There is a long history of martial arts in Vietnam. Some are adaptations of similar styles from the region, while others are homegrown, developed by Vietnamese masters through years of study. Here are the 10 martial arts from Vietnam you should know.
Also called Vovinam, this style employs a wide variety of techniques, including grappling, strikes, counter-attacks and the use of weapons. Võ Việt Nam is the most widely studied and practiced martial art in the country. It was created in 1938 by Nguyễn Lộc, who hoped that by teaching Vietnamese people how to fight, they would be better able to overthrow the colonial French.
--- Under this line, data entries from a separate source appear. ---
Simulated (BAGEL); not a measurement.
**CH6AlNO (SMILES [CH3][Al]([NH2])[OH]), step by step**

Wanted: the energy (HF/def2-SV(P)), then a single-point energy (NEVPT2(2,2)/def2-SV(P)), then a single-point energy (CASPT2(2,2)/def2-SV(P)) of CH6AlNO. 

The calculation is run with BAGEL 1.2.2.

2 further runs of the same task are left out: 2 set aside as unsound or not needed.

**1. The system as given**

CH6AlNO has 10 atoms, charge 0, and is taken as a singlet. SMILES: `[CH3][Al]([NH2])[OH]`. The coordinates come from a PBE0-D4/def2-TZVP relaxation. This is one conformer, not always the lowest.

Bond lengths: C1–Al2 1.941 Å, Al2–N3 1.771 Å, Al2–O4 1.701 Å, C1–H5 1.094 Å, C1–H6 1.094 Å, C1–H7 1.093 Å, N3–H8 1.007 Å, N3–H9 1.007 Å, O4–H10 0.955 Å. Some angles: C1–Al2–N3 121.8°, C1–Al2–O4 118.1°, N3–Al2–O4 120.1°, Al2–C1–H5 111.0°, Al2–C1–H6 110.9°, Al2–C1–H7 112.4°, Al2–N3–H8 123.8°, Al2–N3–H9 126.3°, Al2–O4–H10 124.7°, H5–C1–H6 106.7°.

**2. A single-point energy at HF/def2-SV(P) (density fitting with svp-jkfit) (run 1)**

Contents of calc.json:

Bình Định Province, a coastal region in southern Vietnam, is famous for its long history of warriors. This is where the Tây Sơn dynasty was born, from a peasant uprising in the 18th century that was led by three fierce fighters from the region, and from that proud lineage came the Bình Định Martial Arts Style. One of the more notable aspects of this style is that it uses 18 weapons, including chains, spears and hammers.
This young martial arts style was created in 1986 by Ngô Xuân Bính. He lived in Hanoi and wanted to unify Vietnam’s various martial arts disciplines into one – hence the name, which means “One Vietnam.” Nowadays, the style has gained a significant following in Russia.
Traditional Vietnamese wrestling is an integral part of Tết celebrations in many rural areas. Competitors perform a dance to show respect and then try to take out their opponent with sweeps, grabs and takedowns. To win, you must either get your opponent belly up or remove both their feet from the ground. Like other forms of wrestling, no strikes are permitted. Some regions hold their Đấu Vật competitions on carpet, while others use sand.
This style dates back to the Nguyễn dynasty, when Huế was the capital of Vietnam. It was practiced by the Imperial Guards, the people responsible for keeping the Emperor and everyone around him safe. The style is modeled off the movements of a cat, with many quick and deadly strikes.
When the French ended the Tây Sơn dynasty, many people fled south to avoid retributions. Those people who fled brought their Bình Định Martial Arts Style with them and then adapted it to their new homes, in and around Tân Khánh village.
This style began in the Nguyễn dynasty, and was later developed in Saigon. The uniform for Nam huỳnh đạo is distinct from the others in the country because they wear blacks t-shirts – and sometimes no shirts at all for the men.
Sa Long Cương is a sub-group of the larger Bình Định Martial Arts Style. It began in Saigon, in 1964, created by Trương Thanh Đăng. This style is unique in that it also incorporates techniques from Shaolin Kung Fu.
Though classic freestyle wrestling wasn’t created in Vietnam, there is such a following here that it’s worth mentioning. In fact, Vietnam regularly win medals at regional competitions, and there are many schools in the country that focus on this style.
This form combines Chinese martial arts and traditional Vietnamese styles. It was developed in Hanoi by master Nguyễn Nguyên Tộ and then continued by his son. Nam Hồng Sơn is most popular in Hanoi, but there are also several dojos in Germany.